In television, Edlund has worked on other cult programs. He has written for Firefly and Angel. His episode of Angel, “Smile Time,” earned him a Hugo Award nomination. He also co-produced the short lived Point Pleasant, a series about a girl named Christina—who also happened to be the child of Satan. Seems Edlund was destined to work on Supernatural!
His first episode as writer for Supernatural was “Simon Said,” in which the boys encounter another special child of Azazel. His name is Andy Gallagher, and he has the ability to make others do what he wants by the power of suggestion alone. There are victims being left behind in his wake, but as Sam and Dean investigate, it comes to light that Andy is not responsible for the deaths. Instead, it is Andy’s twin brother, named Ansem, that has been eliminating people close to Andy out of jealousy. He also has the same ability, yet he has managed to cultivate it to be used by simple thought alone.
The episode has some of the funniest moments in season 2. Here, we get to see Sam and Dean visit Ash’s room, to be greeted with the sign “Dr. Badass is IN.” Sam tries to get Ash to talk to them, but it isn’t until Dean says, “Hey, Dr. Badass?” that the door opens. The most awkward and charming moment of the scene is when Ash states, “Well, hell then. Guess I need my pants.”
Upon meeting Andy, we see Dean do the unthinkable: hand over Baby without a second thought. The moment is freaky yet delightful all at once. We know something has to be going on with Andy, but we can’t help but laugh at Dean’s baffled expression as Andy drives away. Most memorable is Andy’s van. Its entrance into the episode is almost as epic as seeing Baby’s revival in the episode “Bloodlust.” The song “Stonehenge” by Spinal Tap provides it soundtrack. They start to search the van, Sam and Dean discover that Andy is very smart in his reading choices, “Hegel, Kant, Wittgenstein, that’s some pretty heavy reading, Dean.” but when Dean picks up the massive bong, and delivers the line, “And Moby Dick’s bong.” we know that Andy may have some strange gifts, but he’s more endearing than sinister.
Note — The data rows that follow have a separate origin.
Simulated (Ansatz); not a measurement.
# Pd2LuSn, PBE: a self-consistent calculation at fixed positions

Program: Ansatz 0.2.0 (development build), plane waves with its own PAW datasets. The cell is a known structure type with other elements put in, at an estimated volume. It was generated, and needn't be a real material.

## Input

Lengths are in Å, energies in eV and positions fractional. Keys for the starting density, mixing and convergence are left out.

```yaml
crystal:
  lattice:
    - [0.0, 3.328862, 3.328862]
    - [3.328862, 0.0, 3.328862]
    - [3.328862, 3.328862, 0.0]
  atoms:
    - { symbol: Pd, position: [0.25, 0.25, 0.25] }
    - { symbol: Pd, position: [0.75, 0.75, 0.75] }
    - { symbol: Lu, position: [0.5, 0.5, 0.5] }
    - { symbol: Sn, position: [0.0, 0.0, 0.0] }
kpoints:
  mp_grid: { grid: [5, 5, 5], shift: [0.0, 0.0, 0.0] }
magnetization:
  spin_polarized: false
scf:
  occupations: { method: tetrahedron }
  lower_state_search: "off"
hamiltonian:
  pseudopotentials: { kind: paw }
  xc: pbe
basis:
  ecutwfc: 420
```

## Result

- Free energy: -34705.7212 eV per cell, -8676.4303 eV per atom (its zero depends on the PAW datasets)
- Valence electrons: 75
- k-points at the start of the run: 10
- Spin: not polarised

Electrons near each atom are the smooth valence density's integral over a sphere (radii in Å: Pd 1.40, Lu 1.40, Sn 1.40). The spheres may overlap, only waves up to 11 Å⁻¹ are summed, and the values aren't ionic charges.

Edlund also tugs on our heartstrings with his debut into Supernatural. We see Sam and Dean struggle in the aftermath of seeing Andy and Ansem face off. Sam tells Dean, “Right circumstances, everyone’s capable of murder. Everyone. You know, maybe that’s what the demon’s doing. Pushing us. Finding ways to break us.” We feel the pain in this simple dialogue exchange between the brothers, and yet there is a tenderness and affirmation of their brotherhood here. Edlund manages to encapsulate the season’s goal in one statement from Dean, “Doesn’t matter. Look, we’ve just gotta keep doing what we’re doing, find that evil son of a bitch and kill it.”
We see Edlund continue to bring his own quirkiness and blend of drama and comedy to episodes like “Nightshifter” and “Bad Day at Black Rock.” In “Nightshifer,” the boys are confronted with the law in the person of Victor Henriksen while trying to hunt down a skinwalker robbing banks. They befriend Ronald, who is convinced that the bank robber has laser eyes. The sweetness of Ronald’s interactions with Sam and Dean make his ultimate end all the more tragic.
The episode gets some iconic lines, such as Dean’s “I like him. He says “okey dokey.”” and Henriksen’s “And yes, I know about Sam, too. Bonnie to your Clyde.”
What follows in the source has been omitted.